Irving told Heidemann that he was on the point of changing his mind. He had given an interview to the BBC that morning announcing his reservations. Heidemann asked him when it would be broadcast. Next Wednesday, replied Irving. ‘Heidemann’, he wrote in his diary, ‘urged me to say it now as Peter Koch is going on television in New York on Monday with his counter-attack.’ Irving promised to think it over.

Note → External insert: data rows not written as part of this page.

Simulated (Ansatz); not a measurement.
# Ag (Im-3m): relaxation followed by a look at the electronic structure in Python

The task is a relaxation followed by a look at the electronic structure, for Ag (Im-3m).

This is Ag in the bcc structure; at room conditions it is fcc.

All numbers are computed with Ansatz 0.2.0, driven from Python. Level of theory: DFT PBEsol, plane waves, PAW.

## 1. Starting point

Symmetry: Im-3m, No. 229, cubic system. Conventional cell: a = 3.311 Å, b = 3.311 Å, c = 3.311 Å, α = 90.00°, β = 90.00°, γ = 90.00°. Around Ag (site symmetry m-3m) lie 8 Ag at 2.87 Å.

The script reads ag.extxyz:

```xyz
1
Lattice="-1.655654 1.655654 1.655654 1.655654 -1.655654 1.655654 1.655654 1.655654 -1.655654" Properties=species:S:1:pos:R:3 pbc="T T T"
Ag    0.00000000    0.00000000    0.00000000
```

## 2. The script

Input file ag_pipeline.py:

Meanwhile, that afternoon, Radio Moscow had resumed its attack on the diaries with a heavy-handed ‘satirical broadcast’ to West Germany. Its target was a new one: not Stern , but the rest of the republic’s press, at that moment filling its pages with reports of the affair. The broadcast took the form of a story set in the office of the editor of Die Welt . The editor wants to know what he should put in the paper over the next few weeks. The home editor suggests unemployment, which is about to reach three million. The foreign editor suggests the deployment of American missiles. The editor-in-chief ‘explodes’:

‘You are quitters. The hit of the coming months is the diaries of our Führer. Granted, the copyright is in the hands of our business rivals. To hell with them. Nobody can stop us discussing the authenticity of the diaries. We shall quote from the diaries in every edition and in every column. You [he says to one reporter] will have to take care of statements by historians from abroad. You [to another] provide interviews on the subject with comrades-in-arms of the Führer. What is important is to make the Führer appear as respectable as possible. And you, well you go to Berchtesgaden, to the former residence of the Führer. He says in his diary that his favourite alsatian, Blondi, always stopped at the gate during walks. You take samples of the soil there and give them to the laboratory. If these soil tests are compatible, then…?’

‘The diaries are authentic,’ the reporter bursts out.

‘That’s right,’ the boss says, grinning. ‘Let’s get to work now. And don’t say a word about missiles or unemployment.’

* * *

For once, Hugh Trevor-Roper had other things on his mind apart from the Hitler diaries. Friday 29 April was an important occasion in the life of Peterhouse – the day of the annual college Feast, an ancient ritual of good food and fine wine. The guest of honour was the Lord Chancellor, Lord Hailsham, who arrived in mid-afternoon to take tea with Trevor-Roper and his wife in the Master’s Lodge.

It was now four days since the historian had given orders to have all telephone calls to the Lodge stopped at the porter’s switchboard. It was inconvenient, particularly with a member of the Cabinet in the house. In some trepidation, Trevor-Roper decided to rescind the instruction. The telephone rang almost immediately. ‘I’ll answer it,’ said Hailsham.

It was the Observer .

‘I’m afraid Lord Dacre is not at home at present,’ said the seventy-five-year-old Lord Chancellor. ‘May I take a message? I’m his butler.’

It was an amusing end to what was otherwise one of the more unpleasant weeks of Trevor-Roper’s career.

TWENTY-EIGHT

AS THE CRISIS over the Hitler diaries worsened, Rupert Murdoch flew back from New York to London. The Sunday Times ’s reputation was clearly in jeopardy, but Magnus Linklater was struck by Murdoch’s apparent lack of concern. He seemed almost bored by the diaries: they were yesterday’s deal; his restless mind had already moved on to other matters. In commercial terms, the question of whether or not the diaries were genuine was of only minor importance. In the past week, sales of the Sunday Times had increased by 60,000 copies. As long as the controversy continued, circulation was likely to remain buoyant. Besides, under the terms of News International’s agreement with Gruner and Jahr, his money would be refunded if the diaries proved to be fakes. Whatever the final verdict on authenticity, Murdoch would not suffer. At a meeting with the journalists involved in the project he readily agreed that if the situation worsened, he would suspend publication. They wanted to know how much worse things had to get. Murdoch said he would pull out of the deal only if there was a 55 per cent chance that the diaries were forged – in other words, the onus was on the sceptics to substantiate their doubts, not on Stern to justify its faith. This irresponsible formula was, none the less, regarded at the time as a major concession on Murdoch’s part.